Sanctions — Inherent Power Sanctions Require Clear and Convincing Proof of Bad Faith in Fifth Circuit — Imputation of Counsel’s Bad Faith Here Insufficient

In re Moore (Cadle v. Moore), 2014 U.S. App. LEXIS 470 (5th Cir Jan. 9, 2014):

The Cadle Company ("Cadle") is a creditor of the bankruptcy estate of James H. Moore, III ("Moore"). Cadle originally brought suit against Moore in state court. After Moore filed for bankruptcy, Cadle removed its action to the bankruptcy court and allowed the estate's trustee to assert its claims. Over Cadle's protests, the trustee sought to settle the claims, and Cadle ultimately re-acquired them at auction. But the bankruptcy court then found that Cadle had paid the trustee's attorney's fees even after the two had become adverse over the settlement issue, and dismissed the adversary proceeding based on its inherent power to sanction a party for abuse of judicial process. The district court affirmed, and Cadle appeals. We reverse the district court, vacate the order of dismissal, and remand to the bankruptcy court.***

IV

Cadle finally contends that the court erred in dismissing the adversary proceeding under its inherent sanction power.

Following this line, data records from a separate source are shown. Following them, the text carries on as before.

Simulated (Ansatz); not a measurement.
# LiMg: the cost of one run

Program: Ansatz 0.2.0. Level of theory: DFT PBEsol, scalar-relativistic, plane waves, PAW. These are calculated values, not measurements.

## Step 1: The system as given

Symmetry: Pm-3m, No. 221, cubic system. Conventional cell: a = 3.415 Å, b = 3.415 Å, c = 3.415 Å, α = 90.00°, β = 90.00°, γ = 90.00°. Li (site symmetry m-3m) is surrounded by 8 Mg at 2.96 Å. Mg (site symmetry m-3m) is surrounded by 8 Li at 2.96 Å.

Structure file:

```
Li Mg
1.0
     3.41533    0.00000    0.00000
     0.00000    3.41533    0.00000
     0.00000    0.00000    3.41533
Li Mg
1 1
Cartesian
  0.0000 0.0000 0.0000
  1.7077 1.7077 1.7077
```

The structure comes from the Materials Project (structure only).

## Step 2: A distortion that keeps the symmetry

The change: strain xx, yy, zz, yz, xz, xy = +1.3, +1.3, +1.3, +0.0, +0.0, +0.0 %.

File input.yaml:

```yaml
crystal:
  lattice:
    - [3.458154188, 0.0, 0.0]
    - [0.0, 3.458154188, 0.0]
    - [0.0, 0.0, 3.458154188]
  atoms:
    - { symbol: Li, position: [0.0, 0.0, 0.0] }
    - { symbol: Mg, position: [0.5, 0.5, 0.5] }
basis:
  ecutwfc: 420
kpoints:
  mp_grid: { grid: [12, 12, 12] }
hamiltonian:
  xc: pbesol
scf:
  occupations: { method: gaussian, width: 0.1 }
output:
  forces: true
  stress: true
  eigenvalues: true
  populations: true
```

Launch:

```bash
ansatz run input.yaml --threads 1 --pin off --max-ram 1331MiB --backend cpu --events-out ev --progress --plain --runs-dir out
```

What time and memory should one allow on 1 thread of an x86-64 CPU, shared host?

"We review de novo a district court's invocation of its inherent power and the sanctions granted under its inherent power for an abuse of discretion." Positive Software Solutions, Inc. v. New Century Mortg. Corp., 619 F.3d 458, 460 (5th Cir. 2010) (citation omitted). A decision to invoke the inherent power to sanction requires a finding of "bad faith or willful abuse of the judicial process," which finding we review de novo. Gonzalez v. Trinity Marine Grp., Inc., 117 F.3d 894, 898 (5th Cir. 1997) (citation omitted).6

6   See also In re Yorkshire, LLC, 540 F.3d 328, 332 (5th Cir. 2008) (court must find "bad faith conduct" before imposing sanctions under inherent power); Goldin v. Bartholow, 166 F.3d 710, 722-23 (5th Cir. 1999) (same).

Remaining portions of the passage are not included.